ANCHORAGE, Alaska - A group called Alaskans Protecting Our Economy is mostly funded by a trade association based in Canada that represents foreign-flagged cruise ships, according to public documents.

Alaskans Protecting Our Economy represents individuals and businesses who oppose Ballot Measure 2, a citizens' initiative that would tax cruise ships and make them get state pollution discharge permits, among other steps.

The measure will go before voters in the Aug. 22 statewide primary.




Alaskans Protecting Our Economy received $593,300 in contributions as of May 11, according to filings with the Alaska Public Offices Commission. All of it came from the Vancouver-based North West CruiseShip Association.

Only donations greater then $500 must be reported to APOC, so it's possible the group received additional money.

The cruise-ship association represents major cruise lines that bring nearly 1 million visitors a year to Alaska, a majority of the state's tourists.

It's fair to say that the cruise association is leading the funding effort, said Steve Frank, chairman of Alaskans Protecting Our Economy.

"Certainly the cruise association has a large financial interest in the initiative. They don't want to see it passed," he said.

The group expects to raise another $600,000 or so from the cruise lines between now and the primary, said Frank, a Fairbanks, Alaska, lodge owner and former state senator.

"The bulk of it will be spent on media," Frank said.

Alaskans Protecting Our Economy has hired Oregon-based Pac/West Communications to lead the advertising effort and political strategy to defeat the ballot initiative.

The Outside influence irks ballot-measure organizers.

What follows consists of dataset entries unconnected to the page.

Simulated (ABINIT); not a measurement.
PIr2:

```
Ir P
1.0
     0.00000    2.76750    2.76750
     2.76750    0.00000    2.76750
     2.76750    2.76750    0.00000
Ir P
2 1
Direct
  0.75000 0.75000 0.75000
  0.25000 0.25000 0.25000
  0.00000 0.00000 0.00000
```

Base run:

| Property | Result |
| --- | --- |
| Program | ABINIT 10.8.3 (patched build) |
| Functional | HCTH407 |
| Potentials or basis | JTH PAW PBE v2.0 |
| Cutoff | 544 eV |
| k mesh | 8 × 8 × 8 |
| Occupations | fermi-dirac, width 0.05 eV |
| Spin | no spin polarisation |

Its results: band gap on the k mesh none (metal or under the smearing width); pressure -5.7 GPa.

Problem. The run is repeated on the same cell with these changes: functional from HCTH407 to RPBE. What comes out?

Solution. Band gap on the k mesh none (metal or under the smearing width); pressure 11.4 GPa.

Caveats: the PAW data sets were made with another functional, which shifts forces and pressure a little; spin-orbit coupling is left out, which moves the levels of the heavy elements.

"They're trying to give people the impression that it's an Alaskan campaign. They list all these Alaskan companies" on the group's Web site and campaign literature, said Gershon Cohen, a cruise industry critic and initiative sponsor.

"The money is coming from the cruise lines. It's coming from Miami through Vancouver," he said.

Most of the major cruise lines are based in Miami.

"I'm thankful that they're making a large contribution," said Chris Anderson, an Anchorage restaurateur and co-chairman of Alaskans Protecting Our Economy. "These are big businesses with ample resources to work on this."

If the ballot initiative passes and cruise passengers must pay a $50-per-person tax, it could hurt his business and many others, said Anderson, who owns Orso and Glacier Brewhouse in downtown Anchorage.

Initiative supporters predict an extra $50 won't drive away anyone who has invested hundreds, if not thousands, of dollars on an Alaska vacation.

Cohen also said it's wrong that the Alaska Travel Industry Association, a state tourism marketing association, is working to defeat the ballot measure. ATIA, which gets about half of its roughly $10 million budget from the state, is waging a get-out-the-vote campaign against Ballot Measure 2.

"They're not a (political action committee). They're not supposed to be a lobby, yet they're on the leading edge of this effort," Cohen said.

ATIA frequently takes stands on issues that affect its members, said Dave Worrell, communications director. It uses membership dues and not state marketing dollars to do that, he said.